A sharp, sweet, tangy Southern-style barbecue sauce and boozy cherries make this quail dish a standout.
A sharp, sweet, tangy Southern-style barbecue sauce and boozy cherries make this quail dish a standout.

Chef Tanya Holland may have left behind the hustle and bustle of the restaurant industry in 2021 with the closure of her Brown Sugar Kitchen in Oakland, whose superlative fried chicken and waffles prompted a never-ending line of diners eager to enjoy comforting soul food at its best.

Thankfully, though, her cooking and community championing continue on in her new cookbook, “California Soul” (Ten Speed Press), of which I received a review copy.

It was written with Maria C. Hunt, a California-based journalist who specializes in cultural stories about food, wine, and lifestyle; and Dr. Kelley Fanto Deetz, who holds a PhD in African diaspora studies and anthropology from the University of California at Berkeley.

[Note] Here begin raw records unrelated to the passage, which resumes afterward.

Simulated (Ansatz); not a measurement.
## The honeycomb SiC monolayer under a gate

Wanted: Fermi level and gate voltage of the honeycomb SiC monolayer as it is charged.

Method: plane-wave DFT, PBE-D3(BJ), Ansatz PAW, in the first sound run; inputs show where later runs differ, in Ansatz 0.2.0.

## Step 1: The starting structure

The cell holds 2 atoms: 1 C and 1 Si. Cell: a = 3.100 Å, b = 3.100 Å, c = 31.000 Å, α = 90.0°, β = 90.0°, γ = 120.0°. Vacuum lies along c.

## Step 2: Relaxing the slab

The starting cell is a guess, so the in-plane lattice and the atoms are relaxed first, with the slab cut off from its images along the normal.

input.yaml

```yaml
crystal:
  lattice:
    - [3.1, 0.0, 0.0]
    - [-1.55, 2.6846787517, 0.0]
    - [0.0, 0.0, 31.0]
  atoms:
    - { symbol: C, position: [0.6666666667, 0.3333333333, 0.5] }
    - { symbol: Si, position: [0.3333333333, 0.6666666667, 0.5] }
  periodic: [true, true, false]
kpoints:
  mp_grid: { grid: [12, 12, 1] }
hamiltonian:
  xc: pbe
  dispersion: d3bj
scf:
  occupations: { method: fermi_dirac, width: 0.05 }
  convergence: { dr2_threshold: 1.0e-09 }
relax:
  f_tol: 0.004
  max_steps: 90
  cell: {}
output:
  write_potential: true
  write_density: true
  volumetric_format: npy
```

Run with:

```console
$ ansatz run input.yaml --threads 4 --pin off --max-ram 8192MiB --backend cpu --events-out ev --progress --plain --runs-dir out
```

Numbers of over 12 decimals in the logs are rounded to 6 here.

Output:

It’s a cookbook not just of recipes, but of stories, that reflect the struggles and triumphs of African Americans who migrated from the South to California. Holland knows first-hand that journey, being the daughter of a mother who grew up in Louisiana, and a father who hails from Virginia. As a child, Holland spent many summers in both states, immersed in the gardening and cooking traditions of her grandparents.

Her great-aunts would make their way to Oregon and Southern California. Holland, herself, would move to the Bay Area in 2001, drawn to the fact, she writes, that “California offered an openness to ambition (female and Black) thought leaders and entrepreneurs that I hadn’t experienced on the East Coast.”